If the Agent submits to such Lender a second written request to approve or disapprove such action, and a Lender fails to provide Directions within five (5) Business Days after the Lender receives from the Agent such second request, then any Lender’s failure to respond to a request for Directions within the required time period shall be deemed to constitute a Direction to take such requested action.
(b) In the event that any recommendation is not approved by the Required Lenders and a subsequent approval on the same subject matter is requested by Agent (a “Subsequent Approval Request”), then for the purposes of this paragraph each Lender shall be required to respond to a Subsequent Approval Request within five (5) Business Days of receipt of such request.

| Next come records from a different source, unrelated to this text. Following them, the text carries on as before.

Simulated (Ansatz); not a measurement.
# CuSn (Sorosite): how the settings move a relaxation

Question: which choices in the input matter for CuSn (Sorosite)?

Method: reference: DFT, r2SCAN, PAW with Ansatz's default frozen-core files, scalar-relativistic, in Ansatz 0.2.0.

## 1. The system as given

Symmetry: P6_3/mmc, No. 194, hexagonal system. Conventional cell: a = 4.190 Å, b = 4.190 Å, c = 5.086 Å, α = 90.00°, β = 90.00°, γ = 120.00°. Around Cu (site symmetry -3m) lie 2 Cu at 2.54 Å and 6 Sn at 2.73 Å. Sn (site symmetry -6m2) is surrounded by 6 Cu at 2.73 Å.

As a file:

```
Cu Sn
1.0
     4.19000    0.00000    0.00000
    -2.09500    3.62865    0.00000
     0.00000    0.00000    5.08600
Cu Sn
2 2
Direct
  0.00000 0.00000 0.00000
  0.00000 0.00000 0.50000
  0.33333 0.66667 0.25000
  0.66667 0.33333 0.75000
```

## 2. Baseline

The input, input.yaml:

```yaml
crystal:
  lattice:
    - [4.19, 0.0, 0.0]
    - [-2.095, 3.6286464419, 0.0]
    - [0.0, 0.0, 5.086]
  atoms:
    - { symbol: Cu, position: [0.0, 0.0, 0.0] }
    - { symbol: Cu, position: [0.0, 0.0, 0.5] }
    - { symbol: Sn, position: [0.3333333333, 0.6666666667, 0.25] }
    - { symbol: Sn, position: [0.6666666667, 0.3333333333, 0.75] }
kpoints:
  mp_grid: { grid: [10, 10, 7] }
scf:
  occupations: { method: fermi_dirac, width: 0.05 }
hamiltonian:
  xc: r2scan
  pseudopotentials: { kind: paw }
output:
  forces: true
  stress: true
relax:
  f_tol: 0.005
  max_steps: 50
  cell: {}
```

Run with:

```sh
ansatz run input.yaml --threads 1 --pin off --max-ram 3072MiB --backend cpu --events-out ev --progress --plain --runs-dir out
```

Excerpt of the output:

If the Agent submits to the Lenders a Subsequent Approval Request and any Lender fails to provide Directions within five (5) Business Days after such Lender receives from the Agent the Subsequent Approval Request, then Agent shall make a second request for approval, which approval shall include the following in all capital, bolded, block letters on the first page thereof:
“THE FOLLOWING REQUEST REQUIRES A RESPONSE WITHIN FIVE (5) BUSINESS DAYS OF RECEIPT. FAILURE TO DO SO WILL BE DEEMED AN APPROVAL OF THE REQUEST.”
If the Agent submits to such Lender a second written request to approve or disapprove the Subsequent Approval Request, and the Lender fails to approve or disapprove such Subsequent Approval Request within five (5) Business Days after the Lender receives from the Agent such second request, then any Lender’s failure to respond to a request for Directions within the required time period shall be deemed to constitute a Direction to take such requested action.
(c) Each request by Agent for a Direction shall include Agent’s recommended course of action or determination. Notices given by Agent pursuant to this §14.13 may be given through the use of Intralinks, Syndtrak or another electronic information dissemination system. Agent and each Lender shall be entitled to assume that any officer of the other Lenders delivering any notice, consent, certificate or other writing is authorized to give such notice, consent, certificate or other writing unless Agent and such other Lenders have otherwise been notified in writing. Notwithstanding anything in this §14.13 to the contrary, any matter requiring all Lenders’ or each affected Lender’s approval or consent shall not be deemed given by a Lender as a result of such Lender’s failure to respond to any approval or consent request within any applicable reply period. Notwithstanding anything to the contrary set forth in this §14.13, the Agent, at the direction of the Required Lenders, or the Required Lenders, may at any time take any action that is permitted hereunder to be taken by the Required Lenders.”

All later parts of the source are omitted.